Critical points of a polynomial are where the derivative is zero, indicating potential peaks, troughs, or flat areas. For a cubic polynomial, like the one in our problem, there could be at most two real critical points. In our scenario, the critical point is at \( x = 2 \). This means that if we were to graph the polynomial, at \( x = 2 \), the slope of the tangent will be zero, representing either a local maximum or minimum. To find a critical point, set the first derivative of the polynomial equal to zero and solve for \( x \). Understanding this helps in determining the shape and behavior of the polynomial at specific points on its graph.

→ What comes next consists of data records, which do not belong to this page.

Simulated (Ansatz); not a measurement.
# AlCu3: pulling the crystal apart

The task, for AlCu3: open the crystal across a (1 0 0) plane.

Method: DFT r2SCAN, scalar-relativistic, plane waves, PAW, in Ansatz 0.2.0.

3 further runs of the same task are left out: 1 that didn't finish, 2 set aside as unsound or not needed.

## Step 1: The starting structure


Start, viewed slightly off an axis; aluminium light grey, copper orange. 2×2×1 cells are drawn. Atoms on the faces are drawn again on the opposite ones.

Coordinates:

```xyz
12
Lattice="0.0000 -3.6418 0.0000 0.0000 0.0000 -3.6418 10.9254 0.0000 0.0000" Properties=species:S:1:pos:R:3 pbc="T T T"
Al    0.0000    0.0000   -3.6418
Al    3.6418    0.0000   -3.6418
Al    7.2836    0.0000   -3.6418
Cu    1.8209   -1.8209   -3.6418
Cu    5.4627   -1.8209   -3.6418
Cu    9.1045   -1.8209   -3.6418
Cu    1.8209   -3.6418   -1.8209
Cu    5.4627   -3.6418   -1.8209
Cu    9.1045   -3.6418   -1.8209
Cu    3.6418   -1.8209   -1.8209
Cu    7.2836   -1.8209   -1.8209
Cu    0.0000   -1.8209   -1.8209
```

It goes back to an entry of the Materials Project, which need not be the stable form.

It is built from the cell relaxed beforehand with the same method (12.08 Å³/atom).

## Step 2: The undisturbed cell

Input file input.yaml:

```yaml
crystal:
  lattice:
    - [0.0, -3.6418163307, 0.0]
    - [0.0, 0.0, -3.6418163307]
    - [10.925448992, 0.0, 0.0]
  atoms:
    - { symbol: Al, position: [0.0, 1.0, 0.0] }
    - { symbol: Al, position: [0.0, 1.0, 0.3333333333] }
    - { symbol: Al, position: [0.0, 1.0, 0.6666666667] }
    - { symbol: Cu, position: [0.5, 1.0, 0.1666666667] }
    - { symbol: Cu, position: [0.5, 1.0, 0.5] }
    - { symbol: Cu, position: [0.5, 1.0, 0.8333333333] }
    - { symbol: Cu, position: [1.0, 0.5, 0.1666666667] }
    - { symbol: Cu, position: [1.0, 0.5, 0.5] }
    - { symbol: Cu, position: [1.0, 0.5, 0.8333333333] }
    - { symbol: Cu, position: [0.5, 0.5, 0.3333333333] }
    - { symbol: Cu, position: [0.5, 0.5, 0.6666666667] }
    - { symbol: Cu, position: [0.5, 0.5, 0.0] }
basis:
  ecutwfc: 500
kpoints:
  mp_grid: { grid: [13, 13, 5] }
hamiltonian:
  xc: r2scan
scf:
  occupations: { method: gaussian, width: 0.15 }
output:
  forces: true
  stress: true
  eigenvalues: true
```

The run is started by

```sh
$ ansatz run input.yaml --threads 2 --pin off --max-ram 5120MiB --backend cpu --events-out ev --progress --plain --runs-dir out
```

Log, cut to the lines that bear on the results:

Inflection points occur where the second derivative of a polynomial changes sign. This indicates a change in the curve's concavity. For cubic polynomials, typically, there's one inflection point. In this problem, the inflection point is given at \((1, 4)\). At an inflection point, the second derivative \( f''(x) \) is zero but changes sign around \( x \). This means the curve changes from concave up to concave down, or vice versa. You can locate the inflection point by setting the second derivative equal to zero and solving for \( x \). Recognizing inflection points aids in comprehending the overall shape and curvature of a polynomial graph.

A cubic polynomial equation is expressed as \( f(x) = ax^3 + bx^2 + cx + d \), where \( a, b, c, \) and \( d \) are coefficients. The leading coefficient \( a \), given as 1 in this exercise, indicates the degree of the polynomial. For our specific problem, the process involves:

• Setting the derivative \( f'(x) \) equal to zero to find critical points.
• Utilizing the second derivative \( f''(x) \) to find inflection points, like \((1, 4)\), by ensuring \( f''(1) = 0 \).
• Determining constants by using known points. For example, substitute \((1, 4)\) into \( f(x) \) to solve for \( d \).

This method allows us to systematically solve for the coefficients in the polynomial, ensuring the shape and properties of the curve meet the requirements for critical and inflection points.